AWS SysOps: Automating Incident Response with CloudWatch, Lambda, and SNS

During my recent attempt at the AWS Certified SysOps Administrator exam, I encountered several questions focused on monitoring and automation. Most of them revolved around CloudWatch, CloudTrail, and responding to incidents using Lambda, SNS, or SQS.

One scenario stood out: developers were dealing with a memory leak in an application. While they worked on a fix, the SysOps Administrator needed to keep the service running with minimal disruption. This inspired me to write a post detailing how AWS tools can help us automate operational responses like this.

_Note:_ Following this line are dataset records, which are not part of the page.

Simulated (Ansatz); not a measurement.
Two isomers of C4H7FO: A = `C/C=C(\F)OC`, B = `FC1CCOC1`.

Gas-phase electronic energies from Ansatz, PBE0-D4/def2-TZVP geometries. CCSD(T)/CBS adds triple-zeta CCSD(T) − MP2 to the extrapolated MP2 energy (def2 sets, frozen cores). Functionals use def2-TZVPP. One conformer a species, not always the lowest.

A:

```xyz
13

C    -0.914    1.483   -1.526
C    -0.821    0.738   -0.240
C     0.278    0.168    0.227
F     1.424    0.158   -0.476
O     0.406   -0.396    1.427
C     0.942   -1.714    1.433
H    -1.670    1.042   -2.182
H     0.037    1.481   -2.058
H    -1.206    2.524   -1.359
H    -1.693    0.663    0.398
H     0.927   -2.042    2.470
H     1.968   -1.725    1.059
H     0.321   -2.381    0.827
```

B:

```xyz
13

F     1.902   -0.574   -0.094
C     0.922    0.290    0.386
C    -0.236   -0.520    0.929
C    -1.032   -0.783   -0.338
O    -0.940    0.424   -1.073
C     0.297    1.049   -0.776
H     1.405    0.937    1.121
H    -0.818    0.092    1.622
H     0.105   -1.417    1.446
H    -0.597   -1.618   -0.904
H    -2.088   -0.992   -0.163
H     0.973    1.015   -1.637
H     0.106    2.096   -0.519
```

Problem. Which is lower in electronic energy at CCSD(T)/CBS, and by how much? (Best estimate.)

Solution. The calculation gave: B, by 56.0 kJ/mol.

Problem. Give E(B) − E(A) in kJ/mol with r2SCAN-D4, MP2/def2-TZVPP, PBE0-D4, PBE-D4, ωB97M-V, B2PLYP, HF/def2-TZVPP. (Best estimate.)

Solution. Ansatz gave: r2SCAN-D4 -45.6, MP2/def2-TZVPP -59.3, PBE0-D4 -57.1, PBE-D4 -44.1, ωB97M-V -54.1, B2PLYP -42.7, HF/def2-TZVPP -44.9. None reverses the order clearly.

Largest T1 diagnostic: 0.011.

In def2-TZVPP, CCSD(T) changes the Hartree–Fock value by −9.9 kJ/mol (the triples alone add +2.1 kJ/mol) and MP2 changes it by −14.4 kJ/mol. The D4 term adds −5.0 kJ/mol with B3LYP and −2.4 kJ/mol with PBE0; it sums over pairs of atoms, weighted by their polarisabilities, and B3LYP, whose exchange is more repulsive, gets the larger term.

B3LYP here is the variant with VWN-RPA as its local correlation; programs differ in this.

🧠 Real-World Scenario: Memory Leak in Production

Let’s say an EC2 instance is running an application that occasionally crashes due to memory leaks. The development team acknowledges the issue but needs more time to patch it.

Goal: Keep the application available by restarting it when memory usage reaches a critical threshold automatically.

🧰 Key AWS Services for Automation and Monitoring

Before we dive into the real-world scenario, let’s briefly cover the core AWS services used by SysOps Administrators:

Amazon CloudWatch: A monitoring service that collects metrics, logs, and events from AWS resources and custom applications. It enables you to create alarms based on thresholds (like CPU or memory usage) and trigger automated actions.
AWS Lambda: A serverless compute service that lets you run code in response to events without provisioning or managing servers. It’s commonly used to automate remediation tasks, such as restarting a service or sending notifications.
Amazon SNS (Simple Notification Service): A fully managed pub/sub messaging service. It allows you to send messages (notifications) to multiple subscribers (like Lambda functions, email addresses, or SMS) when something happens.
Amazon SQS (Simple Queue Service): A managed message queue that decouples microservices, distributed systems, and serverless apps. It’s ideal for handling asynchronous workflows or buffering high-volume events for later processing.
AWS CloudTrail: A logging service that captures all API calls and changes made within your AWS account. It’s essential for auditing, governance, and triggering events based on specific actions, like resource creation or policy changes.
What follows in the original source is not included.